I hope that I am not putting forward too black a view, but I read with considerable interest the debates in the other place and note that there is a potentially serious
Column 64environmental problem in the Bill. Short-term lets may lead to exploitation for short-term gain which would result in long-term detriment to the environment. Furthermore, in Wales there are three pilot areas for a scheme called Tir Cymen, which is similar to the farm stewardship scheme in England. Several schemes operate in my constituency and have been a great success. For example, there is heavy over-subscription for entry to the schemes. That typifies the environmental awareness of farmers who have been excellent and sympathetic custodians of the land for centuries.
Secondly, the modest sums that are available under these schemes are welcome in the current economic climate. The core point is that, typically, the schemes involve a 10-year cycle of works to be carried out. Many tenants in my constituency have signed up to them, but what is to become of such schemes in future if those tenants--I use the term loosely--have agreements that are for five years or less? I put that question to the previous Minister of Agriculture, Fisheries and Food on two occasions--once on the Floor of the House and once during a private discussion. I regret to say that I am still awaiting a reply.
The matter is important not simply for the tenants but more broadly for the environment. The mere fact that the Tir Cymen scheme and the stewardship schemes are so popular means that the point should be urgently addressed. If there is a prevalence of agreements with terms of five years or less many thousands of people will not be able to enter these environmentally sustainable and friendly schemes. On Second Reading in the other place Lord Elis-Thomas said: "agricultural production and food production is an essential part of countryside management as is environmental and land management and the ensuring of countryside sustainability in environmental and landscape terms for future generations."--[ Official Report , House of Lords, 28 November 1994; Vol. 559, c. 507-8.]

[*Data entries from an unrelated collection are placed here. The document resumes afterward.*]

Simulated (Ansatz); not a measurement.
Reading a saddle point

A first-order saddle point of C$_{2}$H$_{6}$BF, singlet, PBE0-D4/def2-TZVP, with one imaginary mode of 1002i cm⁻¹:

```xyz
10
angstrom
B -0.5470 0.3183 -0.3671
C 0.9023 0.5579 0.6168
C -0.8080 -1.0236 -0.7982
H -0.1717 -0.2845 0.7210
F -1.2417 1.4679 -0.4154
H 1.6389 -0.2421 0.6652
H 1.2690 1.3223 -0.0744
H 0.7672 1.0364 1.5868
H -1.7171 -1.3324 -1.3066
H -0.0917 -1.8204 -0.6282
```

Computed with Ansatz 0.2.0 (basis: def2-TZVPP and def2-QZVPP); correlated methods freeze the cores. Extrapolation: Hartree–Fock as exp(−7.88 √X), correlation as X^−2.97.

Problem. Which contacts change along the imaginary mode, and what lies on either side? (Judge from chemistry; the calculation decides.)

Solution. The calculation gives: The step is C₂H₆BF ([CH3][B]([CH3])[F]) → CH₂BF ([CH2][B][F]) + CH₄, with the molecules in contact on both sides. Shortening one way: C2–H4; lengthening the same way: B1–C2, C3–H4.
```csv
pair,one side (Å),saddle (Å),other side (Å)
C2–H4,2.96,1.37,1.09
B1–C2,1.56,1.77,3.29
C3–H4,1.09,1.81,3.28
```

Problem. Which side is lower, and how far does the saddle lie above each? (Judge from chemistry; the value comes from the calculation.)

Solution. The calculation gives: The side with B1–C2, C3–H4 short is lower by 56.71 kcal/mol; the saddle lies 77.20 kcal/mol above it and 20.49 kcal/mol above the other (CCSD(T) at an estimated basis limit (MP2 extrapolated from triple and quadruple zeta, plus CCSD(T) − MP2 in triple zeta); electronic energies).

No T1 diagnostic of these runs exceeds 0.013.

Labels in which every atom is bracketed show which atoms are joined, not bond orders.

To that I say, "Hear, hear". No doubt in debates on the Bill the Government will be able to assure us that that point will be cleared up and that diversification in farming will not be hampered. That is also an important aspect, although it may not matter as much in my constituency because people who live on a mountain cannot start to grow coconuts. However, in many areas of England and Wales it is important. I hope that nothing in the Bill will stand in the way of further diversification because that is necessary. Something to that effect would be better in the Bill.
At a later stage I hope to develop the need for a written tenancy agreement in each case. Banks and lending institutions will be even less impressed if nothing is reduced to writing.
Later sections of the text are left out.